Hoekstra Sees FPI Deal As Renewed Threat

HOLLAND — At least one office furniture maker expects to report a sales increase this year: the federal government.

That growth will come in a year when the office furniture industry is experiencing layoffs because of the weakened U.S. economy, highlighting the need for change, U.S. Rep. Pete Hoekstra says.

Hoekstra used the situation last week to promote his latest effort to eliminate the monopoly the government’s Federal Prison Industries holds in supplying federal agencies with everything from office furniture and supplies to textiles and electronics.

“It will grow because it does not have to compete for the business,” Hoekstra said.

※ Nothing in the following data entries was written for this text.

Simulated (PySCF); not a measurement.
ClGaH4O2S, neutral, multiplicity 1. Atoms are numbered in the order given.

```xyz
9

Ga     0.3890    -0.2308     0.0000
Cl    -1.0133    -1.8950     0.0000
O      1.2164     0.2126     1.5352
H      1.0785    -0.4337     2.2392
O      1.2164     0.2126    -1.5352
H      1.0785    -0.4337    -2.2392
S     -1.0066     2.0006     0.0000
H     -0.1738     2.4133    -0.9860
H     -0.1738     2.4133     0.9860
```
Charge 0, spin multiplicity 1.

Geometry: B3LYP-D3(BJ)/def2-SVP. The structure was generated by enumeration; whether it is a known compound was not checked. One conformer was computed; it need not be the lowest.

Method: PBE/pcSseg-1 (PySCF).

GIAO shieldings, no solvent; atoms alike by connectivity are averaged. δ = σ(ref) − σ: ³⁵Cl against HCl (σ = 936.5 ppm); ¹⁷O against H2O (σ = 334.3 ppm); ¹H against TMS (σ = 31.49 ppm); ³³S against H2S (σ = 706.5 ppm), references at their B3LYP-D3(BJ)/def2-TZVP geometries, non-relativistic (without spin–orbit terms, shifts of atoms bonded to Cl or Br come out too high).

Hoekstra spoke against the backdrop of the new U.S. Social Security Administration office in Holland, which was forced to delay its opening by 30 days because of a month delay in receiving its office furniture from FPI, he said.

“I think there are folks in West Michigan who know something about office furniture who were not even provided with the opportunity to compete for this business,” he said. “We’re not saying they (FPI) can’t provide that furniture. We’re saying that if you want to provide that furniture, you’ve got prove to us and the people inside that building making the decision that you can provide it on time, with the right quality and the right price, and that you can provide a better deal.”

FPI employs more than 21,000 federal inmates to produce a myriad of products, including office furniture, that it markets under the Unicor brand name. Hoekstra wants to remove a provision known as mandatory-source status that requires federal agencies to buy first from Unicor, unless they receive a waiver from FPI.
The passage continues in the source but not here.